The Videotron Centre was built with one goal in mind: to play host to the reborn Nordiques, because NHL expansion wasn’t going to consider Quebec City without a modern arena in place. Well, the arena exists, and Quebec City still isn’t getting an NHL team. Money well spent?
The city and the province split the cost of the 18,259-seat arena, which came in at around $370 million (CAD). And then they turned the entire thing over to telecommunications giant Quebecor for $33 million, with the national assembly passing a controversial law to protect the arrangement from potential lawsuits. (Conflicts of interest abound: Qubecor’s controlling shareholder Pierre Karl Péladeau was the leader of the Parti Québécois from May 2015 until he resigned last month.)
You didn’t hear much fuss about this outside of Quebec—where a large majority of residents outside of Quebec City were against their taxes funding the arena, but were given no say in the matter—probably because it was viewed as the cost of getting a team. (It shouldn’t be, obviously.) Qubecor wasn’t going to put up the expansion fee unless the public built it an arena; the NHL wasn’t going to award a franchise without Quebecor in the picture.
And yet. Whether it was because of the weak Canadian dollar, the questions about the market size, or the NHL’s desire to balance its conferences, Las Vegas got an expansion team and Quebec City didn’t. And now Quebec City is stuck with a big expensive arena that it paid for, and continues to pay for.
The contract for the arena obligates Quebec City to pay half of the arena’s operational deficit, a figure that amounted to $730,000 in its first four months of existence.
It was the opposition at Quebec City that revealed the numbers during a presentation of financial statements by city officials Monday afternoon. The financial records of the Videotron Centre are not available to the public as they are protected by a confidentiality agreement.
“If we project this over one year, it’s a $2.2 million dollar deficit,” Paul Shoiry, the leader of Démocratie Québec, said.
(Please note the confidentiality agreement; if opposition politicians had not announced these figures, citizens would have no idea how much money they’re still pumping into a largely empty arena.)
The deficit was likely not part of the projections for the arena, because those projections included an NHL team—which in itself was an inaccurate projection. And it does not look like things are going to get better anytime soon.
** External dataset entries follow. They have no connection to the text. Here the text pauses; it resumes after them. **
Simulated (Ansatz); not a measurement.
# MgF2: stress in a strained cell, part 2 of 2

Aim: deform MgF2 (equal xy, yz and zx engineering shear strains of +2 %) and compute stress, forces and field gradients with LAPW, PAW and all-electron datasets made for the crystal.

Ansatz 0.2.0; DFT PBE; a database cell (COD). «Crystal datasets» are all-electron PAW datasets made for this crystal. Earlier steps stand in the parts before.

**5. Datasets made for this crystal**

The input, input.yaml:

Is it likely that the Videotron Centre will suddenly turn a profit? Outside of games for the junior hockey Quebec Remparts, the next event listed for the building after that Oct. 4 NHL exhibition is a concert on Nov. 21. And then, um, a hypnotist on Jan. 4. That is not a lot of events.
You got fucked over, citizens. You didn’t get a vote but your lawmakers spent your money on an arena that was immediately handed over to a $10 billion corporation. You’re still paying Quebecor’s bills. And you didn’t even get that NHL team you were promised.